I can remember at that time when I got offered the job on FIFA I asked some friend of mine 'should I take it?'

Andrew Wilson

He mentioned sitting with the FIFA team at 2am, looking at a broken build of the game and wondering if the series would ever be successful. The defining moments came when they set an ambitious goal for the future and an extensive recruitment overhaul of EA Canada, the FIFA studio at the time, that led to an international team with 19 nationalities.

"We were like the UN of game development teams, but we were all unified around a passion for football. And I think that was the first step."

The second was convincing EA bosses to let the team focus on connected play, at a time when online was still fairly new and uncertain.

"We had this dream of wouldn't it be amazing if by the time we got to the 2010 World Cup, we could have 11 on 11 online play with 22 real humans around the globe? Wouldn't that be amazing?"

"And I remember the first time we stood up and gave that presentation the company thought we had rocks in our head."

That decision changed everything, and as the team started to work backwards from that goal, starting slowly, at 5 vs 5 play, they had to make major changes to game play.

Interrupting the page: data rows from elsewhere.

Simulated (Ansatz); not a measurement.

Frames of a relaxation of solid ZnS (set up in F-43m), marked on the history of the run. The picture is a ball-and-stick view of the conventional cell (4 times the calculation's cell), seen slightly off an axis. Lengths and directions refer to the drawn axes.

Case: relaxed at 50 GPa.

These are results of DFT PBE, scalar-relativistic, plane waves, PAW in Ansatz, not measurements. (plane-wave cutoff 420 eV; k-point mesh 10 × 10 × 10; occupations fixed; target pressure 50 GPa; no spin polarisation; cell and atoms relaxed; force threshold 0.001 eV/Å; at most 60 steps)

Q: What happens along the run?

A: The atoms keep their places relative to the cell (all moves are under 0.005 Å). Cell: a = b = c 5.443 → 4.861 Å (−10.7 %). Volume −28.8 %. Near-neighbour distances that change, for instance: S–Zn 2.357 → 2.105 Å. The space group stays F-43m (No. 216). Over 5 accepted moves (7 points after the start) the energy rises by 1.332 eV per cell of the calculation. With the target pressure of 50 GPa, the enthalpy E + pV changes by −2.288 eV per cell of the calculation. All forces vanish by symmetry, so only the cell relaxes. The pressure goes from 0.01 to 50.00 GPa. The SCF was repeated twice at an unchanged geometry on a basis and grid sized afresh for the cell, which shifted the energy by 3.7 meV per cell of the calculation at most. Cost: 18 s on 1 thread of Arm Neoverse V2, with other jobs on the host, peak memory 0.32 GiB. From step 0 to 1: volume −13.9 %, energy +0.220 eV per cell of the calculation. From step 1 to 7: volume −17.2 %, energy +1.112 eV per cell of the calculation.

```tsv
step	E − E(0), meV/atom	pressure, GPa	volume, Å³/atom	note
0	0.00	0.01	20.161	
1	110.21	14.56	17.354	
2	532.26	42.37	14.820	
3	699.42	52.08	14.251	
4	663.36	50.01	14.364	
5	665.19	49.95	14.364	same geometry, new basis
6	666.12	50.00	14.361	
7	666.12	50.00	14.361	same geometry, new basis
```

"You had to make being a left back interesting!" laughed Wilson, explaining the thinking behind the introduction of Be A Pro.

"We said 'OK, we need to take you online and let you play as a single player online,' and then ultimately we evolved, so 5 versus 5, 10 versus 10, until we got to 11 versus 11."

"Basically we worked back from and started from the basics of control that we would need to ultimately deliver that vision, and here we are today."

Asked about one of the biggest challenges for the series, continuing to innovate on the football game without complicating it, and avoiding complacency, he pointed to Apple and analytics as unlikely guides.

"What I think we have now that we didn't have even three or four years ago is we've got 5 million online FIFA games played a day, and all of our offline modes are connected and feeding data, so we're getting billions, literally billions of telemetry events every day, terabytes of data.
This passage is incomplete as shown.